Brilliant Boden wrap up drive for five
IT may 'just' be the number after four and before six but five has been something of a cursed number in GAA lore.
First Kerry in 1982 and then, last year, Kilkenny failed to stretch their respective All-Ireland dominance into five championship titles in-a-row so going into yesterday's Evening Herald Dublin SHC 'A' final in Parnell Park, Ballyboden St Enda's had every right to be wary.
They needn't have worried. Half a decade's superiority over Dublin hurling has resulted in a fifth county title, won at the expense of one of the pre-Boden era giants, O'Toole's, by a revealing scoreline of 3-12 to 0-9.
As is their wont nowadays, Liam Hogan's men dominated the match and without their twin treasures, Conal Keaney and Stephen Hiney, the extent of the result -- and indeed their total dominance of this year's competition -- merely proves how far they have come since winning their first title back in 2007.
The absence of the talismanic Keaney and Hiney may yet stifle their Leinster ambitions but they look no less equipped for the task than they were with the duo in tow this time last year.

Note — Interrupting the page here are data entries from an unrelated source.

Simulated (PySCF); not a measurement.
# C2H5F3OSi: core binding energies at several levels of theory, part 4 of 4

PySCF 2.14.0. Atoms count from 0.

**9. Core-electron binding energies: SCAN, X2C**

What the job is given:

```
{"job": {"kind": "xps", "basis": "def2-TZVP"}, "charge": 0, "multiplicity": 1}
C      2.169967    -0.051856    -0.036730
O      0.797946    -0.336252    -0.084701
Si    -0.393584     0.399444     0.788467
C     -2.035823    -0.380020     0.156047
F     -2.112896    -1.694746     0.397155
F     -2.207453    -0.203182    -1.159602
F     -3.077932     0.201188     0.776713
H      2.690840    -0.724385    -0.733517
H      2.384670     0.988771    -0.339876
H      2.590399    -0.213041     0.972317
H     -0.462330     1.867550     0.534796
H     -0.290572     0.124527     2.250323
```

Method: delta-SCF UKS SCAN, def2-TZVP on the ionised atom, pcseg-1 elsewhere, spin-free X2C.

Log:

It's one of the immense strengths of this Ballyboden team that without two current Dublin seniors, former inter-county players and -- most probably -- future Dubs can step into and take up the strain.
Yesterday, even the previously spectacular Paul Ryan had a slightly off day but the rest of the 'Boden attack duly filled in the scoring gaps anyway.
This year's All-Ireland SHC top-scorer averaged 10 points in the championship before yesterday's final, but managed 'only' 1-3 -- all from placed-balls, and shot more wides in the first half (five) than we can remember Ryan hitting in 2011 in its entirety.
No matter. A former Dublin sniper, Emmet Carroll, pitched in with 1-2, Ryan's county team-mate, Conor McCormack, got 1-1, while the impressive David O'Connor also made his mark with a brace of excellent points.
Carroll's goal after 16 minutes was the first sign that 'Boden possessed that extra gear which the rest of the hurling teams in Dublin have failed to match for the past half a decade.
No one likes scoring championship goals more than Carroll (and few, if any, have scored quite as many) and he showed the old instinct was still there when he capitalised on some hesitance from the O'Toole's full-back line to deal with a long Stephen Nolan sideline to put Boden out in front by 1-3 to 0-3.
Until that juncture, it was largely tit-for-tat, with O'Toole's starting Peadar Carton and Graham Morris in midfield and profiting from their typical blood-and-thunder approach.
Unfortunately for O'Toole's, there is no team quite so well equipped for physical exchanges as St Enda's and and there isn't a 'Boden player quite so physical as centre-back, Stephen Nolan.
The former Wexford star dominated the airspace around Boden's own '45' and with Stephen Nagle, Dean Curran and Marty O'Sullivan also excelling in defence, there was little doubt but that O'Toole's would be forced to feed off a premium of scoring chances.
At the other end, Carroll, McCormack and O'Connor made hay.
It says plenty of the growing reputation of Ryan's dead ball skills that when Carroll was fouled by Michael Cunningham outside the large square, a excited murmur came from the various stands and terraces around Parnell Park. Nothing surer, we thought, than Ryan would go for goal.
He did. And the result was somewhat predictable and coming as it did -- at the very end of the first half and after a string of three 'Boden points -- it was really the killer moment.
Typically, O'Toole's didn't let their heads drop but, even more typically, 'Boden smelled blood and went looking for flesh. McCormack -- who put in an astoundingly committed display -- found himself isolated with Cunningham just 20 metres out right in front of Brendan McLoughlin's goal just two minutes after the restart.
The man who sprang to the attention of the Dublin senior management with his performance in last year's county final with an incredible goal against Craobh Chiaráin, repeated the trick -- albeit from much closer in -- by barging his way past his marker and firing home. From there -- 3-6 to 0-7 -- the contest was over and as the rain descended, both teams missed a scatter of chances.
If anything, Ballyboden should have finished with a greater winning margin. McCormack was fouled by a trio of panicked O'Toole's backs just three minutes after his goal but Ryan's pristinely-struck penalty pinged back off the bar and he was denied. Likewise, Tim Sweeney might have hit the net with his first touch after a sumptuous move involving Shane Durkin and Simon Lambert but blazed marginally over.
All in all though, it was an impressive display of Boden's superiority, one which suggested strongly that there is more to come.